If `malloc(0)` returns a non-null pointer, can I pass that to `free`?

Question

I've been reading over discussions of how malloc behaves when you request a zero sized block.

I understand that the behavior of malloc(0) is implementation-defined, and it is supposed to either return a null pointer, or a non-null pointer that I am nonetheless not supposed to access. (Which makes sense, since there's no guarantee that it points to any usable memory.)

However, if a get such a nonaccessable non-null pointer, am I allowed to pass it to free in the usual way? Or is that illegal, since the pointer I get from malloc(0) may not point to an actual allocated block of memory?

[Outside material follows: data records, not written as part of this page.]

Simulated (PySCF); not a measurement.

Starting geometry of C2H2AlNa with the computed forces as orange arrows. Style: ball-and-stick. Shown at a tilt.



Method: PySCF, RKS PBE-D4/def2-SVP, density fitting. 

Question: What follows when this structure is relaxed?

Concretely, does the following code have well-defined behavior:

#include <stdio.h>
#include <stdlib.h>

int main() {
    int* x = (int*) malloc(0);
    if (x == NULL) {
        printf("Got NULL\n");
        return 0;
    } else {
        printf("Got nonnull %p\n", x);
    }
    free(x); // is calling `free` here okay?
}

Wrong format specifier in printf though, cast to unsigned long if you want to use `lx` — M.M, Jun 02 '17 at 14:27
"If size is 0, then malloc() returns either NULL, or a unique pointer value that can later be successfully passed to free().", https://linux.die.net/man/3/malloc, RTFM :p. — Stargateur, Jun 02 '17 at 14:27
yeah I'm on OS X and their man pages often aren't as good as those on Linux. — pnkfelix, Jun 02 '17 at 14:29
You are also guaranteed to be able to pass `NULL` to `free()`. Whatever `malloc()` returns can be safely `free()`d (once). — rici, Jun 02 '17 at 14:32
@M.M, no don't cast pointers, at all. In code like this use `void*` instead of `int*`, don't cast the result of `malloc` anyhow, and use the `%p` specifier to print pointers. — Jens Gustedt, Jun 02 '17 at 14:40
@JensGustedt `%p` format is not defined whether it's hex, decimal, what the formatting is... there are reasons to convert pointers to integers for printing, to control the output format — M.M, Jun 02 '17 at 14:43
@M.M, and there are good reasons that this is implementation defined, pointers are not always expressible as simple numbers. Those platforms where they are and that I know of, they use hex representation. Do you know of any other? — Jens Gustedt, Jun 02 '17 at 17:06
The bigger problem is that casting a pointer to `unsigned long` will truncate it on LLP64 platforms like MSVC++. If you have to cast a pointer to an integer, cast it to `uintptr_t`. — dan04, Jun 02 '17 at 23:43
[don't cast the result of `malloc` in C](http://stackoverflow.com/q/605845/995714), and [use `%p` to print pointers](https://stackoverflow.com/q/9053658/995714). @M.M if you want to control the format, at least cast to [`uintptr_t`](https://stackoverflow.com/q/1845482/995714) and print with [`PRI?PTR`](https://stackoverflow.com/q/5795978/995714) — phuclv, Jun 03 '17 at 05:34
somewhat ironically, my original version of the question did cast to ... well, to `intptr_t` (not `uintptr_t`), but my heart was in the right place... — pnkfelix, Jun 08 '17 at 20:39

apriori · Accepted Answer · 2017-06-02T15:33:00.003

The C99 standard (actually WG14/N1124. Committee Draft -- May 6, 2005. ISO/IEC 9899:TC2) says about malloc():

The pointer returned points to the start (lowest byte address) of the allocated space. If the space cannot be allocated, a null pointer is returned. If the size of the space requested is zero, the behavior is implementation defined: either a null pointer is returned, or the behavior is as if the size were some nonzero value, except that the returned pointer shall not be used to access an object

and about free():

Otherwise, if the argument does not match a pointer earlier returned by the calloc, malloc, or realloc function, or if the space has been deallocated by a call to free or realloc, the behavior is undefined.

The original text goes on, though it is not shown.